The Grampound Times

 

Did You Know?

I find pleasure in occasionally printing for your information the often incredible but always amusing “DID YOU KNOW” items researched and provided by the Secretary of “The Grampound Times” Management Committee Betty Murdoch. Here is her latest offering:

  • Penzance was the birthplace of Marie Bronte, Mother of the Bronte sisters - the house where she was born is still there in Chapel Street.

  • Ripon is Briton’s oldest city, granted a Charter by Alfred the Great in 886.

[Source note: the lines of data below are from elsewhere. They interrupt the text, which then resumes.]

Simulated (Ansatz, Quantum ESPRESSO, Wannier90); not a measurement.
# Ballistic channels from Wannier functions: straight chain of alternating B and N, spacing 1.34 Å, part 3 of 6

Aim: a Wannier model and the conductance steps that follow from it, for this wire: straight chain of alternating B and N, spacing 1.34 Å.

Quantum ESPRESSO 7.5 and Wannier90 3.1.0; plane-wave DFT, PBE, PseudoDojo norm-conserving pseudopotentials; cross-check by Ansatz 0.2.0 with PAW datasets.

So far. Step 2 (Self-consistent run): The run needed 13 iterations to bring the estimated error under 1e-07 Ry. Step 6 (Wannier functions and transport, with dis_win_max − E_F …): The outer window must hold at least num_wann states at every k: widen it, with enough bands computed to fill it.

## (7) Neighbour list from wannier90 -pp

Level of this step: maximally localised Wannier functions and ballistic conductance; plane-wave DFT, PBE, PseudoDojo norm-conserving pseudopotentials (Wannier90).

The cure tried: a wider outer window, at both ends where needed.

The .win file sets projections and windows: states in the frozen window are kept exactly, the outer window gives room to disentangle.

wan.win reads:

  • The first ‘Keep Fit’ class for English housewives was held in Sunderland in 1929.

  • The smallest warm-blooded animal in the world is the bee-hummingbird of Cuba - two and a quarter inches long from bill tip to tail tip.

  • The word ‘Pommie’ comes from the first convicts sent to Australia where they had the legend P.O.M.E marked on their foreheads. It stood for ‘Prisoner of Mother England’.

  • The oldest recorded competition in England, the Dunmow Flitch, dates from 1244 and is mentioned in Chaucer’s Canterbury Tales.

  • The first Bramley Apple tree grew from pips planted by Mary Ann Brailsford at Southwell in 1809 and this tree still bears fruit today.

  • Cheddar cheese has been made at Cheddar for over 800 years.

  • Poodles originated in Germany 500 years ago as hunting dogs.

  • St. Gabriel is the Patron Saint of T.V. workers.

  • Alderney is the only place where you can find blond hedgehogs

  • Hock docky was a Georgian word used for shoes and a Squeezer meant a hangman’s noose.

  • The world’s first advertising agency was founded by William Taylor in London in 1786.

  • Sherlock Holmes has been portrayed on screen more often than any other fictional character, the detective having been played by 75 actors in 211 films.

  • The thumb is so important to human dexterity that a larger proportion of the brain is devoted to controlling it than controlling the whole of the chest and abdomen.

  • Emeralds were mined in upper Egypt as early as 1300 BC

  • A bear’s sense of smell is 7 times more acute than that of a bloodhound.

  • Reuters, the news agency, began in 1850 using pigeons.

  • The world’s largest invertebrates are squids. Occasionally a large specimen may surface - one measured over 57 feet long in New Zealand and another washed up in New Zealand was 70 feet long. The traditional enemy of squids is the sperm whale.

  • The dark Dozmary Pool in the middle of Bodmin Moor is where, it is said, King Arthur’s sword Excalibur was cast and lies there still.